Saturday, 8 November 2014

Singapore Writers Festival: A Packed Saturday

Today at Singapore Writers Festival was packed to say the least! 

I began the day at a panel discussion Translated Literature: A dynamic Conversation. The highlight of this, for me, was hearing Hungarian-born, British-resident, English-language poet George Szirtes reading in Hungarian, a language in which I couldn't even recognise sounds as words - it reminded me of hearing Chinese for the first time, when I was similarly clueless as to which sounds made words.

I then went to a panel Love Stories, which paired two bestselling women writers, UK novelist Adele Parks, and Indian author Ira Trivedi, whose latest book, India in Love: marriage and sexuality in the 21st century  is an examination of contemporary attitudes to love, sex and marriage in India. 

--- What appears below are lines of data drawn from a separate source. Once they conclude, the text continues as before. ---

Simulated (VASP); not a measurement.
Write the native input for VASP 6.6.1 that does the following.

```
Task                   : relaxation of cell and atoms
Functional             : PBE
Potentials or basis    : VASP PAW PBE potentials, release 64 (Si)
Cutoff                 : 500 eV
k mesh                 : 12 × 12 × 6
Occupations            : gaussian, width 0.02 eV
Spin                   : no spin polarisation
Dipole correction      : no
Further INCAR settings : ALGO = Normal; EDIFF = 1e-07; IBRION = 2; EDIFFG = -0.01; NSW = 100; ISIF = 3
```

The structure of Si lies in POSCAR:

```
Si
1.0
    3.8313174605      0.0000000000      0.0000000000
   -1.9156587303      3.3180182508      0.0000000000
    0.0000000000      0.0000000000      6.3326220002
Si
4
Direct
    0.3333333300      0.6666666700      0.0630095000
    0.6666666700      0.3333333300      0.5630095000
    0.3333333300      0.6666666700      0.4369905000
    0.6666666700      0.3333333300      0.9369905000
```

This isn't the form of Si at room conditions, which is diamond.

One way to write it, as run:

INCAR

After that I caught part of a discussion Morality And Writing, which was about the role, or otherwise, of writers and literature in "teaching" values.  All the panellists, including internationally-acclaimed Karen Joy Fowler, were much taken with a metaphor suggested by Singaporean-Malay novelist Isa Kamari, who said he thought novels need not be about drawing bold lines, but could rely on dotted lines, with the interesting things happening between the dots - including discussion on morality.

Next I went to hear Geoff Dyer, a British essayist previously unknown to me, in conversation with Robin Hemley, head of a local creative writing programme linked to Yale, which has a campus in Singapore. Dyer read a very funny passage about attending a  fashion show in Paris, whilst knowing nothing about couture. I now intend to seek out his books. 

I finished my day at another event featuring Adele Parks, also Indian novelist Ashwini Devare, and Straits Chinese novelist Lee Su Kim.  The formal topic of discussion was Women At The Crossroads, and the three authors  explained how this meant different things in their three different cultures - the most impassioned advocacy on behalf of women came from Devare, who pointed out that 50% of women in rural India are still illiterate, still have few choices, or chances, and have yet to reach any of those crossroads women in other parts of the world take for granted - whether to marry, whether to have children, and so on.